The Ukraine Crisis: Handle With Care Today’s arguments sound rote and thoughtless. For an example, look to George H.W. Bush in 1991.

I don’t know what’s coming in Ukraine or what the U.S. should do beyond think first of its national interests. The trick is defining those interests for this moment and with these players. We have to get it right and the stakes feel high, but there seems a paucity of new thinking. I find myself impatient with confidently expressed declarations that we have no interest in a faraway border dispute, that Russia and Ukraine have a long and complicated history, and in any case the story of man is a tale of organized brutality, so get a grip. That’s not . . . right. A major land war in Europe? The first since World War II? We have no interest in what might be the beginning of a new era of brute-force violations of sovereignty? One involving our allies, with which we have treaties?

The arguments on the other side sound careless, rote: Get tough, push back, ship weapons, show Putin who’s boss. That sounds like politicians saying what they’ve said for 70 years, and at this point not out of conviction but because they have no new moves, barely a memory of new moves.

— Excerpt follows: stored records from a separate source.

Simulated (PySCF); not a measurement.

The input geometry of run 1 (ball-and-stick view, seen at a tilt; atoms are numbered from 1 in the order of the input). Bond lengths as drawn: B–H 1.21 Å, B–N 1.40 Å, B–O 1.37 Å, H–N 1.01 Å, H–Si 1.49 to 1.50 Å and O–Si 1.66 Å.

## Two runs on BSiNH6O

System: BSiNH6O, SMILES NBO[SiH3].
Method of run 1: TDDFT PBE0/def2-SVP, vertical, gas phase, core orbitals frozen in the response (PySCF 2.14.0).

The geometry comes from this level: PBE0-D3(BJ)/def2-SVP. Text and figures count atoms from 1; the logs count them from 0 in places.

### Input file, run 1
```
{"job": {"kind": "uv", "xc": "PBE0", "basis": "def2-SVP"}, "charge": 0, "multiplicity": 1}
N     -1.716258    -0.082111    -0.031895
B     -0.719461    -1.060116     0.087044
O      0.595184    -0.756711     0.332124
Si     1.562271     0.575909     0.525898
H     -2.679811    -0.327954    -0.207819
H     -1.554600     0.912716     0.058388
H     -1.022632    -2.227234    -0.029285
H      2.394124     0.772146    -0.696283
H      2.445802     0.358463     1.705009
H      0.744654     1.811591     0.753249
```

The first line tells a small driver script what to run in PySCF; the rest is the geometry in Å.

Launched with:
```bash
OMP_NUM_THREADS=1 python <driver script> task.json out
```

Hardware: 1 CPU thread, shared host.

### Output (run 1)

None of our political leaders are thinking seriously, or at least thinking aloud in a serious way.

It is hard not to be skeptical of sanctions as a deterrent to Russia. Aren’t we sort of sanctioned out? Does Vladimir Putin really fear them? Hasn’t he already factored them in? And wary of other responses: U.S. troops on heightened alert, the North Atlantic Treaty Organization reinforcing Eastern Europe with ships and fighter jets. Doesn’t this carry the potential of a spark that turns into a fire? This is the moment a writer would add “especially in the nuclear age.” I’d say especially in this later and I fear less rigorous part of the nuclear age. Forty-five-year-old field commanders are 76 years removed from Hiroshima and have likely never read John Hersey. They don’t carry a natural and fully absorbed horror about a launch caused by confusion, miscalculation, miscommunication. I sort of explain life to myself by assuming everyone’s drunk. That could literally be true of any given Russian general marching through the steppes.

So let me say at least one constructive thing: that we don’t worry enough about nuclear weapons. We have lost our preoccupation with them. For leaders who remembered World War II, it was always front of mind. Now, less so. Which is funny because such weapons are in more hands now than ever before. The world we live in, including the military one, seems more distracted than in the past, less rigorous and professional.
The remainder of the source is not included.